MEXICO CITY (Reuters) - The former mayor of the southwestern city of Iguala has been charged with last year's kidnapping of 43 students who are feared to have been killed, a top security official said on Tuesday.
Tomas Zeron, director of criminal investigations at the federal Attorney General's office, said that prosecutors had obtained an arrest warrant for former mayor Jose Luis Abarca and 44 others on charges of kidnapping the 43 students.
President Enrique Pena Nieto is facing his deepest crisis over the government's handling of the investigation. Anger over the case spurred sometimes violent demonstrations around the country late last year.
Zeron did not specify when the warrant was obtained, but it appeared to be the first charges filed against Abarca that are directly related to the students' disappearance even though authorities have said the mayor and his wife were the masterminds of the kidnappings since October.
Zeron spoke to reporters after meeting with family members of the missing students.

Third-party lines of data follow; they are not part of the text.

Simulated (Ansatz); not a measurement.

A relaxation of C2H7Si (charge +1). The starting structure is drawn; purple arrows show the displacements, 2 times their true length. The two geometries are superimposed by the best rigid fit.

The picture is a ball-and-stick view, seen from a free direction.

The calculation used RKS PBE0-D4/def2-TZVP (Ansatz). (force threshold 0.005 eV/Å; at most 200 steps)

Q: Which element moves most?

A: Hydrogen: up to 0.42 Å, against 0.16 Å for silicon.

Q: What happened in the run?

The students were allegedly abducted by police working with a local drug gang in the southwestern city of Iguala on the night of Sept. 26. On Monday, the federal courts authority said a judge had ruled Abarca's wife will stand trial for links to organised crime.
Abarca and his wife, Maria de los Angeles Pineda were captured by federal police in Mexico City in November.
Abarca was already facing charges of links to organised crime as well as kidnapping and murder charges related to other cases besides the students.